Vietnam's Da Nang City’s Investment Promotion Center though saw a sharp decline of 45 percent in foreign direct investment (FDI) capital in the first three months of the year still turned down two foreign invested projects capitalized at hundreds of millions of dollars on the grounds that they may cause environmental problems.
Both of the projects were in the textile, dying and garment sector, including a $200 million project registered by an investor from Hong Kong and another registered by an investor from South Korea.
Da Nang City has one of the most beautiful beaches in the planet, is focusing on developing a tourism industry and is targeting sustainable development. It has decided to attract only projects using high and clean technologies.

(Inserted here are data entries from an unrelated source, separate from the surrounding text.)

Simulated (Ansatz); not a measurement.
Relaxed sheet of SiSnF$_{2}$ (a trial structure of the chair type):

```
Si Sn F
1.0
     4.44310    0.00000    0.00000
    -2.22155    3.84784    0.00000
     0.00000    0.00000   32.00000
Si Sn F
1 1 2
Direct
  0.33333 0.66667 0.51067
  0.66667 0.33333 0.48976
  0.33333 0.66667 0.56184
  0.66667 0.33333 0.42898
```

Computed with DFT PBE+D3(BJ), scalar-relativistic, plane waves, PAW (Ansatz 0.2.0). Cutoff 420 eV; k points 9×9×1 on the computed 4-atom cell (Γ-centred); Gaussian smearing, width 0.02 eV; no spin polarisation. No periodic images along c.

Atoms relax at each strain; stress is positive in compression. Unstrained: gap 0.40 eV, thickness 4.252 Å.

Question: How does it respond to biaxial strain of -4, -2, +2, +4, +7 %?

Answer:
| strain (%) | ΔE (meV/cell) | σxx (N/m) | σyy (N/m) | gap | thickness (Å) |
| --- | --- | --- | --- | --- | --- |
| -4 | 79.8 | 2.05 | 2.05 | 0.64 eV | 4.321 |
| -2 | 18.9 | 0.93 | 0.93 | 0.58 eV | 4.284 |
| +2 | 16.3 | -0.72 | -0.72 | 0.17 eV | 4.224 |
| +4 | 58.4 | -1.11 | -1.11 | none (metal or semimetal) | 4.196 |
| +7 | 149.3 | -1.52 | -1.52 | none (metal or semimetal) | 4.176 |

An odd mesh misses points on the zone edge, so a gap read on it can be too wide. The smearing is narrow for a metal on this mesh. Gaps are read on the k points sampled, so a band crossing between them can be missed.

Da Nang is not alone. Ba Ria-Vung Tau and Dong Nai also announced they are not encouraging projects in labor-intensive and polluting industries.
Even Hai Duong, a northern province does not have big advantages to attract investors yet has decided to stop licensing projects in six business fields, including dyeing and textiles.
While admitting that local authorities have every reason to refuse dyeing and textile projects, some analysts have expressed their worries about the implementation of Vietnam’s plan on developing the textile & garment industry to take full advantage of the TPP (Trans Pacific Partnership) Agreement.
HCM City, Binh Duong and Dong Nai provinces were the first three localities which stated that they would not encourage dyeing and textile investment projects, which may cause pollution to the local environment. However, a local newspaper quoting sources saying that the local authorities are now rethinking their decisions.
Dong Nai provincial authorities have listed dyeing & textile as conditional business field, while the investment projects in the field will be licensed if investors can satisfy the requirements on waste treatment.
Binh Duong will also consider licensing dyeing & textile projects because it has developed a large industrial zone with good infrastructure ready to receive investments.
In HCM City, according to Tran Viet Ha from the HCM City Industrial Zone (IZ) and Export Processing Zone Management Board (Hepza), the agency has instructed some IZs such as Dong Nam and Hiep Phuoc to receive key textile and garment projects.
However, Ha emphasized that Hepza only accepts large-scale projects using modern technologies, not garment outsourcing.
The city’s authorities predict that the global textile and garment market will grow rapidly. Meanwhile, the TPP trade agreement will bring opportunities to develop Vietnam’s textile and garment industry.